As the technology of remote sensing using radiometric observations advances and we are confronted with weaker and weaker signals, stray light corruption will become an increasingly important challenge. Stray light is particularly important for instruments that sample a large dynamic range such as the OMPS limb profiler. In that case, only a very small fraction of photons straying from the high-intensity region of spectral/viewing angle space can dominate measurements in the low intensity region. For the OMPS limb profiler, stray light represents a small linear perturbation to the overall observed energy, even though it dominates observations for some wavelengths and viewing angles. By exploiting those characteristics, we have found that both iterative techniques based on a Taylor expansion of the inverse stray light operator and linear regression models can effectively reduce stray light corruption from the OMPS measurements provided there is sufficient sampling of the measured radiant energy.

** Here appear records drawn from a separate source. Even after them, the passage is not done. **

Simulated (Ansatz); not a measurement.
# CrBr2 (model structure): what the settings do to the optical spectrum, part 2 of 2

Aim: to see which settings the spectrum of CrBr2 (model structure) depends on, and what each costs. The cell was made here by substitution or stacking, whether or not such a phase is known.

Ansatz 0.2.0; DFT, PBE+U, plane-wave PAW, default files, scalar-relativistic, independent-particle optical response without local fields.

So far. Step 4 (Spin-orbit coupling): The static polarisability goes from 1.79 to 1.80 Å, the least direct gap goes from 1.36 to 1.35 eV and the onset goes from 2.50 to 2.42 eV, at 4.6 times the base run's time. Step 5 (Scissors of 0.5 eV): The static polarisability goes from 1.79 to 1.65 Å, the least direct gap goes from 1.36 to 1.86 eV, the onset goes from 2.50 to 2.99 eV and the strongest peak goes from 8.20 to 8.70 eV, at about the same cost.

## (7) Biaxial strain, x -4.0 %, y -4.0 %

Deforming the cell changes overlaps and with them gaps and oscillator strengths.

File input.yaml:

Regression models are extremely efficient in operational application because their cost is incurred during offline training. However, they can perform no better than the data used to train them and only work well for systems whose dynamical operators are largely linear. Regression models can be problematic in an operational application if the instrument undergoes changes (e.g., pixel failure in the detector); with the instrument in orbit, retraining can be difficult. Thus, it is important to both characterize stray light with instrument tests before it is launched and to find stray light removal techniques that are flexible and can be altered to accommodate instrument changes. We examine three variations of an ozone retrieval algorithm that utilizes regression models to characterize photon dispersion and other instrument effects. These three methods are compared in terms of their sensitivity to model error, their sensitivity to errors in the assumed background atmospheric conditions, and complications resulting from dead pixels.